Question

write a quadratic function to represent the values in the table.
x | -1 | 0 | 1 | 2 | 3
y | 13 | 3 | -3 | -5 | -3
f(x) =
(use integers or decimals for any numbers in the expression. type your answer in standard form.)

Explanation:

Step1: Recall quadratic function form

The standard form of a quadratic function is \( f(x) = ax^2 + bx + c \). We can use the given points \((x, y)\) from the table to set up a system of equations. The points are: when \( x = -1 \), \( y = 13 \); \( x = 0 \), \( y = 3 \); \( x = 1 \), \( y = -3 \); \( x = 2 \), \( y = -5 \); \( x = 3 \), \( y = -3 \). Let's start with \( x = 0 \), \( y = 3 \). Substituting into \( f(x) = ax^2 + bx + c \), we get \( 3 = a(0)^2 + b(0) + c \), so \( c = 3 \).

Step2: Use \( x = 1 \), \( y = -3 \)

Now we know \( c = 3 \), substitute \( x = 1 \), \( y = -3 \) and \( c = 3 \) into \( f(x) = ax^2 + bx + c \): \( -3 = a(1)^2 + b(1) + 3 \), which simplifies to \( a + b + 3 = -3 \), so \( a + b = -6 \) (Equation 1).

Step3: Use \( x = -1 \), \( y = 13 \)

Substitute \( x = -1 \), \( y = 13 \) and \( c = 3 \) into \( f(x) = ax^2 + bx + c \): \( 13 = a(-1)^2 + b(-1) + 3 \), which simplifies to \( a - b + 3 = 13 \), so \( a - b = 10 \) (Equation 2).

Step4: Solve the system of equations

Now we have Equation 1: \( a + b = -6 \) and Equation 2: \( a - b = 10 \). Add the two equations together: \( (a + b) + (a - b) = -6 + 10 \), which gives \( 2a = 4 \), so \( a = 2 \). Substitute \( a = 2 \) into Equation 1: \( 2 + b = -6 \), so \( b = -8 \).

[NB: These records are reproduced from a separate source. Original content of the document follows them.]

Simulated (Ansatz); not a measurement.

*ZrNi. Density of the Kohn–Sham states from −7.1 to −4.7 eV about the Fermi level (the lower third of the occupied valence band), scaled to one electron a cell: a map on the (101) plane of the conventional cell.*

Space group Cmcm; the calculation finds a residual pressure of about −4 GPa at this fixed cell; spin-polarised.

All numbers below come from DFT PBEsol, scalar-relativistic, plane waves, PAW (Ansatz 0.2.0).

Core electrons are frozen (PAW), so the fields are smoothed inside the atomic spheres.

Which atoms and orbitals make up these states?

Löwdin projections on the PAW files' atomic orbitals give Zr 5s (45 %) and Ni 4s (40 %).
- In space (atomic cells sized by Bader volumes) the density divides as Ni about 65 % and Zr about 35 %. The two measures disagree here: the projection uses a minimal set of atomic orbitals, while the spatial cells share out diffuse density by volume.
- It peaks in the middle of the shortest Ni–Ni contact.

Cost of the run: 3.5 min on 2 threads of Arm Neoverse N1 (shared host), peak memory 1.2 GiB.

Step5: Write the quadratic function

Now we have \( a = 2 \), \( b = -8 \), \( c = 3 \). Substitute these into the standard form: \( f(x) = 2x^2 - 8x + 3 \). We can check with other points, for example, \( x = 2 \): \( f(2) = 2(4) - 8(2) + 3 = 8 - 16 + 3 = -5 \), which matches the table. \( x = 3 \): \( f(3) = 2(9) - 8(3) + 3 = 18 - 24 + 3 = -3 \), which also matches.

Answer:

\( f(x) = 2x^2 - 8x + 3 \)